Benno's talks (systemd and this one) weren't wrong. Systemd *is* a dumpster
fire. It has a lot of cool ideas, but is coded by someone that has poor
listening skills and is more stubborn than he's technically competent. It's
had a crapton of severe security bugs in it. It's given us abominations
like eth4156 as a NIC name. It doesn't like it when you & a job and log out
for Pete's sake. It's a total mess that breaks everything to try to push
the state of the art. Beno's talk on it may have been a little over the
top, but he's not wrong about much of his criticism. Systemd has swung too
far from the do one thing and do it well philosophy, admittedly in ways
that are ham-fisted and don't necessarily mean that it's philosophically
wrong, that it shows at least some of thee wisdom of simplicity.
Benno's Unix talk is similar. He's not wrong. The everything is a file
paradigm has issues.
On Sun, Jan 19, 2020 at 3:47 AM Tyler Adams <coppero1237(a)gmail.com> wrote:
His example of the USB driver was pretty silly. The
unix code even
*looked* cleaner and straightforward compared to the convoluted
windows/mac messes, but he's mad because he had to figure out a *filepath*.
What!?
Figure a dozen file paths out, cat the right thing to them so other files
show up and then you can do the same thing again? That's not a sane
interface. Everything isn't a file. We've known this since the 70's. The
first NCP/TCP stacks were terrible in this way. You opened /dev/net/london.
And while that sounds cool, it means you have to have some kind of name
lookup in kernel which isn't a directory lookup. You either need a userland
daemon to do the work and sleep, or you need to do crazy things like that
in the kernel. And there was no really good way to do what we do with
select, poll, kqueue or the like. And trying to do really high end, high
data rate stuff with read/write is inefficient.

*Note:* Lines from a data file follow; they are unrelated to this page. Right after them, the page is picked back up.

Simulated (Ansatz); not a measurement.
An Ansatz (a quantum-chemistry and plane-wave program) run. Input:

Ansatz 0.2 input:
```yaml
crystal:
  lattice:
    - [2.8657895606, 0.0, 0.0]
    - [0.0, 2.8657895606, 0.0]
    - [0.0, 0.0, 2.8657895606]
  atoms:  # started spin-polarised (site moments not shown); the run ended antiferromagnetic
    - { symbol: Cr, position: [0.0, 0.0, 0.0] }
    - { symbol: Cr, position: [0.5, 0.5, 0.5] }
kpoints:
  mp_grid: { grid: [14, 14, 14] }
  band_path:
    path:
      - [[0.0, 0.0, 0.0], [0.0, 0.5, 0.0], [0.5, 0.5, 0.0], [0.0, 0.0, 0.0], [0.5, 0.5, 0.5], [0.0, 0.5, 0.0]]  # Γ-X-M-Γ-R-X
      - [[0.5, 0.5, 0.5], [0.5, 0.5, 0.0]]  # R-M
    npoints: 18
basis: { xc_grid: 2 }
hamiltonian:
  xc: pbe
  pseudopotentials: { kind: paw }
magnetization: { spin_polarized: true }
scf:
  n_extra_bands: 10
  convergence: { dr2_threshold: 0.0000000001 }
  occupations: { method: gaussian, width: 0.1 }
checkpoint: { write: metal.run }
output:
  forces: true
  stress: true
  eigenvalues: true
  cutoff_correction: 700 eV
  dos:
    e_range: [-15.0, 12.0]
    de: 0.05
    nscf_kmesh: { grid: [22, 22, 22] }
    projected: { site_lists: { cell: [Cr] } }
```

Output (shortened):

At Netflix we use sendfile for our stuff. It's one of the least
unixy things in the kernel. It reads from a file, then TLS encrypts the
file and sends it out the socket. This means state has to be carefully
managed with some setup in userland before the handoff. The other non-unixy
thing is that it's all non blocking. sendfile asks for a set of pages from
a file. When they are ready, it gets a callback to schedule encryption, and
when that fires it's scheduled to the NIC for transmission and either
retransmission or freeing up depending on the ACKs that come back. At
~190Gbps, this isn't something one can do with the normal Unix interfaces,
which was the point of his talk. He's not wrong, but his examples could use
some work.
The real world is messy, and often requires complexity. Going too simple
for simplicity's sake is just as bad as going too complicated for
complexity's sake. A proper balance is needed. And he's not wrong to make
that point.
Warner
P.S. complaining about Benno's involvement in cleaning up FreeBSD's fortune
in response to his talk is lame and puerile. Totally off topic and typical
of the stupid and ill-informed attacks that he attracted around the code of
conduct stuff by jerks that had no stake in the FreeeBSD community, but
instead wanted to fight for their absolute right to be self-absorbed jerks
without consequences. It totally burned him out, and the FreeBSD community
lost a contributing member because of the grief he got. It's unbecoming to
see it on this list.
Tyler
On Sun, Jan 19, 2020 at 12:37 PM Vincenzo Nicosia <katolaz(a)freaknet.org>
wrote:
> On Sat, Jan 18, 2020 at 11:27:39AM -0800, Rich Morin wrote:
> > FWIW, I found this talk to be quite amusing and interesting.
> >
> > "What UNIX Cost Us" - Benno Rice (LCA 2020)
> >
https://www.youtube.com/watch?v=9-IWMbJXoLM
> >
>
> ...which is along the same lines of the talk the same guy gave about
> systemd and why everybody should like it. The message is simple: we
> just want to run our shiny MacBooks and we don't understand Unix
> anyway, so we'd better get rid of it and move on.
>
> A flawed analysis that obviously leads to flawed conclusions.